All things considered, catching up with Z-Wave Alliance at the 2018 Consumer Electronics Show in Las Vegas was very familiar to every other tradeshow they exhibited at over the past few years. Their booth is filled with smaller kiosks, populated with members showing their latest solutions. It feels like a show within a show, and it is an incredibly smart way to prove the application of the Z-Wave protocol. Instead of just talking about Z-Wave, they show just how relevant it is in the today's world.
Notably, this year's booth has moved into the dedicated Smart Home section of the Sands Casino, putting them right in the middle of the action at an enormous 5,000-square-foot booth filled with 35 members and their gear. They also have the Z-Wave Experience House that people are "not just coming to see product; we have live interoperability of our products," said Mitch Klein, Executive Director for Z-Wave Alliance.
"You can see live demo's of products all the time, but they are usually brand-specific," Klein said. "But at the Alliance booth, we are actually showing off an ecosystem and how you can have a choice of different products."
Hogar Control's Milo is the Google Assistant, Z-Wave Response to Echo Plus
"Have you met Milo?"
Taking a second, recall that Amazon released their new line of Echo products in three variations. Two were simple refresh models of their Dot and Echo but the third one, the Echo Plus, occupies an entirely different space. It is was produced with the intention of keeping pace with the Google and Apple premium smart speakers hitting the market around the same time. And while the average consumer may not understand why advanced low-power protocols are useful just yet, Amazon is building esteem for Zigbee.
"In reality, it's not a big deal because the echo is not a hub its never intended to be a hub and for you to implement all the smart activities in a home you kind of a need some kind of gateway or hub anyways," Klein said. "Zigbee is not an interoperability protocol. Just having a chip in it, just doesn't mean much."
So the response from the Z-Wave Alliance was to bring Milo, a smart speaker that is as pretty is as it is functional. Packed with Google Assistant and Z-Wave, it is the direct counterpart to the Echo Plus, and the first of it's kind in the world.
On the software side, the advantages are apparent. It squeezes one of the best voice assistants on the market into the Z-Wave ecosystem, enabling Google to anchor a Z-Wave smart home. On the hardware side, manufacturer Hogar Controls made Milo look very familiar with the current cloth-wrapped-soda can look on the market. One key difference is programming scenes into one of the three physical buttons on the top of Milo that can complete the action without any wake word.
The real secret sauce also comes with the aggressive $149 price tag and the $49 Pebbly add-on that responds to 10 unique gestures, depending on the direction of a swipe. It will be interesting to see how the Milo hits the market and if integrators are looking for this kind of solution.

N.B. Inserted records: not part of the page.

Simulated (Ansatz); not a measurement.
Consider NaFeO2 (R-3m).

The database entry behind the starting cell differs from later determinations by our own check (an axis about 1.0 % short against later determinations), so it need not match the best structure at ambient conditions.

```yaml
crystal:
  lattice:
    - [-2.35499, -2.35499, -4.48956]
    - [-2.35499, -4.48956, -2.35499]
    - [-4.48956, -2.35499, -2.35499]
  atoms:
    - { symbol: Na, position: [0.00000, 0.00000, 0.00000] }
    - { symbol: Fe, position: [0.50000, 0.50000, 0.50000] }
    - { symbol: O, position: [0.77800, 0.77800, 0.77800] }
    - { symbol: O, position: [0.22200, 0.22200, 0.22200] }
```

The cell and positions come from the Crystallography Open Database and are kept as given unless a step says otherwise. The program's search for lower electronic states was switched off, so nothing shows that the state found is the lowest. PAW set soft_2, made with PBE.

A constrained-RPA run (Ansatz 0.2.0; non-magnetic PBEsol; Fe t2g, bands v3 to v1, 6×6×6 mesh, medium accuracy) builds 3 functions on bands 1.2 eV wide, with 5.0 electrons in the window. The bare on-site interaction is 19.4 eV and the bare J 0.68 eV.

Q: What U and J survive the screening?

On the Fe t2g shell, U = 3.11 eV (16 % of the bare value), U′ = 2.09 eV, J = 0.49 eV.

Adobe Iota A Breath of Fresh Air in Crowded Security Market
And just when it seemed there were no new ways to repackage a smart home camera; Adobe Iota offered up one of the most ingenious smart home solutions to date. Adobe is a California based start-up that is releasing an everything-you-might-expect 1080p smart home security camera.
The secret sauce is the ability to act as a smart home hub or respond to an existing one, thanks to Z-Wave. Also of note, the Iota can be a Zigbee hub and plays nice with the big three digital ecosystems from Amazon, Apple, and Google.
One of the other exciting bits about Iota's software is its robust set of options it offers to homeowners. At the booth, Adobe showed off the ability to turn Philips Hue lights on and off or scene set all from inside the app.
Cloud-based storage offered a look at notable events, even if the user didn't subscribe to a premium membership. Adobe says that they hope to change how people think about subscriptions as well, offering 3-day, 7-day, monthly, and yearly membership so people can get the most out of their camera. For just $8, a home-owner can use professional monitoring if they leave for a weekend.